Stories are powerful, not just the ones we tell out loud, but especially the ones we rehearse quietly, over and over, until they begin to feel like truth.
The brain is beautifully efficient. Through repetition, neural pathways strengthen. What fires together wires together.
A thought repeated often enough becomes familiar. Familiar becomes believable. Believable becomes identity.
That is neuroplasticity at work.
And this is where Neuro-Linguistic Programming (NLP) becomes a lantern in the cave.
It gently helps us step back from the old script. It teaches us to notice the language, the images, the tone of the internal narrator. It helps us ask, “Is this story accurate… or simply rehearsed?”
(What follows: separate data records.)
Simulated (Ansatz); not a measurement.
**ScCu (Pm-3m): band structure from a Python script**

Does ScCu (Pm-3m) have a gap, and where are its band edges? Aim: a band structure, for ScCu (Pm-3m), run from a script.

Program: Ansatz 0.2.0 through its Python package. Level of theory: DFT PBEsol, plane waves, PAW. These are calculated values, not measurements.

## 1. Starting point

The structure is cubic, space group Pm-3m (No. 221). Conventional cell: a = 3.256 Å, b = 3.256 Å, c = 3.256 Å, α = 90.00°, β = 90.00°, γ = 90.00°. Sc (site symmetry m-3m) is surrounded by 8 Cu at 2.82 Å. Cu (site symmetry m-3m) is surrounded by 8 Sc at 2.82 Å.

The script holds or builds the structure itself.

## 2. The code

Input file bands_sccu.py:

When we slow down, breathe, and observe instead of merge with the story, something shifts.
We realize:
We are not useless.
We are not hopeless.
We are not helpless.
We are not unlovable.
We are not a failure.
Those were survival interpretations, protective meanings, attempts by a younger version of ourselves to make sense of pain.
And now, with compassion, we can update the script.
NLP helps us realize:
We are useful.
We are hopeful.
We have agency.
We are deeply lovable.
We are learning, not failing.
Notice the difference in your body as you read each list.
Which statements tighten the chest?
Which ones soften it?
That somatic response matters. The body often reveals whether we are repeating an old memory or stepping into present truth.
Scripture echoes this renewal process. “Be transformed by the renewing of your mind,” (Romans 12:2). Renewal implies replacement, not denial, not pretending.
As Neuroscience teaches us, old neural grooves can be reshaped. Old villains can be unmasked. The story can be revised not by force, but by awareness.
You are not the worst thing that happened to you.
You are not the harshest sentence you ever spoke over yourself.